Labels

When your points are labeled it can be helpful to show these labels in the scatterplot.

Hover to play video and turn on audio

You can draw text labels with Jupyter Scatter's label() function:

scatter.label(by='df_column_name')

The referenced column needs to be either categorical or contain strings. For all points with the same value, a text label is drawn.

For instance, say we have the following DataFrame:

	x	y	cat	pval
0	0	0	A	0.51
1	1	0	A	0.80
2	1	1	A	0.25
3	0	1	A	0.01
4	2	2	B	0.65
5	3	2	B	0.99
6	3	3	B	1.33
7	2	3	B	0.01

We can label points using the cat column via scatter.label(by='cat').

When displaying labels, Jupyter Scatter automatically manages label collision and overcrowding. It uses an importance-based static placement strategy such that overlapping labels with a lower priority are visualized at a higher zoom when the collision is resolved. To handle many labels, Jupyter Scatter uses a tiling approach where only a limited number of labels (default: 100) are shown per tile.

You can control the label density with the max_number parameter. For instance, to show fewer labels per tile do scatter.label(by='cat', max_number=50).

INFO

For demo notebooks on how to use labels, see https://github.com/flekschas/jupyter-scatter-tutorial.

Importance

Whenever two text labels would collide, the label with the lower priority is hidden. You can specify the importance via the importance parameter as shown below. If no importance information is used, the number of points labeled by a value is used.

scatter.label(by='cat', importance='pval')

Since importance values are point specific, we need to aggregate multiple values to derive the label importance. By default, Jupyter Scatter uses the mean but you can change this behavior to 'min', 'median', 'max', or 'sum'.

For instance, in the following we use the maximum point importance as the label importance.

scatter.label(by='cat', importance='pval', importance_aggregation='max')

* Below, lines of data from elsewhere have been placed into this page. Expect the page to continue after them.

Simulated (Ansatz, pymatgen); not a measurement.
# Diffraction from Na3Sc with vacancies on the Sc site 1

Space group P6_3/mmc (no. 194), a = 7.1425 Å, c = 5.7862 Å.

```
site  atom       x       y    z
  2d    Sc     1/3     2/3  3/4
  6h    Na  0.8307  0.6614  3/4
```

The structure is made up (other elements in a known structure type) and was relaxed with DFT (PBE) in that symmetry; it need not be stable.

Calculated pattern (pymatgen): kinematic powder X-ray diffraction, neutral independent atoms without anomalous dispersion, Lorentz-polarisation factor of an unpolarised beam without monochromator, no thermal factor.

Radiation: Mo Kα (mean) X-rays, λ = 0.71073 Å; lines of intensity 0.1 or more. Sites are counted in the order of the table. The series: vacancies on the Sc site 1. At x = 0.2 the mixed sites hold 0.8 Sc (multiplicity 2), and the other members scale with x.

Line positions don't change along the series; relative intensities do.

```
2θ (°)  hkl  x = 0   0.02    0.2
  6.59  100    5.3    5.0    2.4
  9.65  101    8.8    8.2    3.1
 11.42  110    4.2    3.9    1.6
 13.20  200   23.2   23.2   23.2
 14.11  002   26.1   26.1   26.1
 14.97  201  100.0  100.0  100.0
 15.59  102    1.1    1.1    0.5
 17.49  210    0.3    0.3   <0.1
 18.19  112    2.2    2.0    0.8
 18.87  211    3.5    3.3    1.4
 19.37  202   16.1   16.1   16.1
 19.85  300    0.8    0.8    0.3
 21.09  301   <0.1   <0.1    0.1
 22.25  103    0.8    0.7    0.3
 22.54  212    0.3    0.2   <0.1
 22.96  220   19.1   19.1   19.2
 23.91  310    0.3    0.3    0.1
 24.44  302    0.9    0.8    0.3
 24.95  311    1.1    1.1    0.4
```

Additionally, it's also possible to specify a custom aggregator function that takes as input an array of floats and must return a single float.

TIP

If you want to count the points and use this as the importance, simply omit importance altogether as that's the default behavior.

Customization

Appearance

You can customize the appearance and placement of labels in various ways. The font, color, and size parameters allow you to adjust the font face, color, and size.

scatter.label(
  by='cat',
  font='arial bold',
  color='red',
  size=36,
)

By default, the label size is constant (i.e., zoom invariant) but you can also enlarge labels as you soon in. To do this, set scale_function to "asinh", which enlarges the label using the inverse hyperbolic sine function.

scatter.label(
  by='cat',
  size=36,
  scale_function='asinh'
)

The inverse hyperbolic sine function is only applied when zooming in and increases the label size sublinearly compared to the camera zoom as follows:

label_scale = asinh(zoom_scale) / asinh(1)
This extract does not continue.